Mr. Potato Head: Thinking like a Good Industrial Engineer
The Mr. Potato Head simulation developed by Dr. Dave Williams (instructor notes available at Dave’s website www.truesimple.com) teaches people how to use Plan-Do-Study-Act cycles. Teams are challenged to build Mr. Potato Head as fast as possible so that the assembled toy matches a standard construct as judged by one team member using a three point scale. The last few times I have led the simulation, we used the standard shown at left.
The simulation teaches elements of testing changes to improve performance. It uses the basics of Plan-Do-Study-Act cycle as defined by the authors of The Improvement Guide and discussed in this blog post.
Here’s how we pose the simulation aim to teams: Build Mr. Potato Head as fast and accurately as possible by the end of the simulation session.
The first build cycle typically takes 60 seconds or more with less than perfect accuracy, as shown by the record from one of our simulation sessions at left.
To run a second cycle, teams take Mr. Potato Head apart and prepare to build it again.
After the third cycle, a few teams may hit on the idea of not disassembling Mr. Potato Head at all, just having a Mr. Potato Head “ready to go.”
At the “3-2-1-go!” signal, a team using the idea of a “ready to go” Mr. Potato Head just presents the assembled toy to the inspector. Less than 1 second to have the task done.
The innovative teams reason this way:
If the purpose of assembling a Mr. Potato Head is to have a Mr. Potato Head that matches the photo, then just skip the disassembly to start from scratch and then skip the new assembly!
These teams demonstrate a fundamental engineering insight: the best way to improve an assembly operation is to eliminate the need for assembly entirely.
Shigeo Shingo codified this insight when he distinguished between process and operations analysis (discussed here)
Practical Application
A couple of hours after last week’s Mr. Potato Head simulation--part of an educational program for program managers at a federal agency--we had a real application of the fundamental engineering insight.

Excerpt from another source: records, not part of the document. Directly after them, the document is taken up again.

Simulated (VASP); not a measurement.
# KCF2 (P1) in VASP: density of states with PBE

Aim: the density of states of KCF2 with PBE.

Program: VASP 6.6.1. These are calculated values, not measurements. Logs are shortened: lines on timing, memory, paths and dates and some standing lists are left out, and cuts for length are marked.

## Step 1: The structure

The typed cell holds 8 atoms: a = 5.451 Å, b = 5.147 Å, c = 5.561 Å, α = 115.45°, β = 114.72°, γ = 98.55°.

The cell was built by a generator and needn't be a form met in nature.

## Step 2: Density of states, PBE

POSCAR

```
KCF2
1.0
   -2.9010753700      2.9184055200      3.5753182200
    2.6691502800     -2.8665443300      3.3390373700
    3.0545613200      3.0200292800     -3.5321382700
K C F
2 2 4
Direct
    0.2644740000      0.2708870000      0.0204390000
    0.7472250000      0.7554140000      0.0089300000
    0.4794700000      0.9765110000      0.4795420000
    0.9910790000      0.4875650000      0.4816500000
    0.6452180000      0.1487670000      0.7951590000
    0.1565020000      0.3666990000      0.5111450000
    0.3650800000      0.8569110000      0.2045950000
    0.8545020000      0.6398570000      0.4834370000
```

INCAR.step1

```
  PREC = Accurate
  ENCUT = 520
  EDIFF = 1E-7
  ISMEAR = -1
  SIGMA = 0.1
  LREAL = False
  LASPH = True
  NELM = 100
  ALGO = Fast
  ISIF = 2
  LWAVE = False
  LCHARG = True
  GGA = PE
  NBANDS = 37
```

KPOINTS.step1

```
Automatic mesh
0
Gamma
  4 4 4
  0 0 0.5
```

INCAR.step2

One of the project teams described an opportunity to improve a service request form. In the past, customers have filled out forms indifferently and inconsistently. The total number of customers is relatively small, about 20, though each customer may work through more than one request for service.
The improvement suggestion: eliminate the need for customers to fill out the form. Rather, have the service manager interview the customers and log the service requests directly so that services can be scheduled for delivery. No need to redesign the service request form and struggle to shape customer behavior.
The team is still considering the opportunity—the legacy form has a strong hold on their thinking and there are some practical issues to work out. Nonetheless, a small-scale test of the “eliminate the form” idea seems like a good idea.
Gerry Nadler’s General Design Perspective
Industrial engineer Gerry Nadler studied practices of effective planners and designers when he developed a theory of planning and design. In particular, effective designers know how to think about a flexible range of purposes. Nadler describes how to construct a hierarchy of purposes, from smaller to larger, to operationalize this design thinking.
Nadler shows that if you shift attention to a larger purpose relative to your original purpose, you open the door to creative and powerful designs. See G. Nadler (1981), The Planning and Design Approach, Wiley Interscience: New York, chapter 12 “Operational Details on Pursuing the P&D Approach”, pp. 135-142.